The main complexity in this area is firstly having a robust calculation of when each cycle falls due, and secondly ensuring that the scheduling system is resilient to maintenance downtime and breakdown (for example, that it is possible to advance or otherwise rearrange the execution of scheduled tasks, or to catch up on tasks that were not executed on their usual cycle, and to deliver correct results in each case).
Judging by the other answers, these complexities are often under-appreciated.
The starting point is a table defining the scheduled tasks - the date range across which they are expected to run, and the cycle(s) of repetition.
You've identified daily, weekly, monthly, and yearly. The first thing to observe is that very frequently someone will want to specify the time of day at which a task runs - not just overnight, or first thing, but after dinner (once another department have finished their morning's work), or last thing (so that people can be held back for overtime, for example). Sometimes also, if the task involves heavy processing, you will want it done at a specific time out of hours, so as not to bog the system down during working hours, or so that two such heavy tasks do not conflict with one another.

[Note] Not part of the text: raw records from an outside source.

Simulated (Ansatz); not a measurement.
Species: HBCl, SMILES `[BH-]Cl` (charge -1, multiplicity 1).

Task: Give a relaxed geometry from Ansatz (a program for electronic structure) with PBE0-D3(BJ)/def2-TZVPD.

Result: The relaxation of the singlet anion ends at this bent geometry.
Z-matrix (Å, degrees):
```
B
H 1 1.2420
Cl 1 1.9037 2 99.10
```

A second thing to observe is that, despite casual appearances, almost no cycle ends up having a fixed period of time between each occurrence. Cycles consisting of months, or some factor of months (twice-monthly, two-monthly, three-monthly/quarterly, yearly) do not consist of a fixed number of days. I therefore make a conceptual distinction between day-denominated periods, and month-denominated periods.
So in practice, you will often end up defining cycles which fall on a specific day counted from the start of the month (or other month-denominated period), but also separately a cycle where the day is specified as a count from the end of the month (for example, the "second-to-last day of the month", which if counted from the start may be any of 27/28/29/30). These are not the same cycles, despite both being monthly.
But even where a cycle does appear to consist of a fixed period of time (obviously daily, also weekly, two-weekly/fortnightly, four-weekly/lunarly), in practice nobody really intends that an email should be generated on Christmas Day, and the list of exceptions will be far larger than that in most firms (including public/bank holidays, company shutdowns, and even ordinary weekends for cycles like monthly or quarterly).
(As an aside, which must be mentioned now in passing, I'm also going to completely ignore the notion of "leap seconds" in UTC.)
So this irregularity in the length of each cycle introduces two more concepts. Firstly, there must be a system of "date rolling", where a cycle occurrence is first calculated trivially, but then adjusted, backwards or forwards, to a relevant working day.
Secondly, there will always be unsystematic exceptions, and you must be able to adjust these by hand.
The consequence here is that the schedule of any given cycle should not be treated as something that is calculated on the fly. Instead, a calendar for every single available cycle should be generated and maintained up to a suitable time in the future, and it must then be capable of further manual adjustments.
Another issue you may encounter, for all month-denominated periods, is defining the starting point of the period. A "financial year" often does not start on 1 Jan, or even on the first day of any subsequent month. The tax year here in the UK starts 6 Apr. The ISO week-year, which allows a year to consist always of an integral number of weeks, does not start on any fixed date (as conventionally expressed). If you're generating scheduled emails for the accounts department, you now better be prepared to address these.
Now I've summarised all the complexity in determining when a scheduled task should run. But I mentioned at the start the problem when, for wholly unplanned reasons, things don't run when they should have, or they fail in the process.
You should therefore have a system that is capable of recording exactly when tasks have and haven't been run, the outcome, and of resolving missed or failed runs (either by retrying, catching up in order, catching up out of order, or skipping the missed tasks entirely), and ensuring that duplicates are not unintentionally performed. It should be possible to review these missed tasks manually first - the sysadmins who have been fixing a problem all morning, will not appreciate a system that comes back online and then immediately bogs down and runs away like a broken diesel engine, performing tasks that would normally have been done overnight over several hours.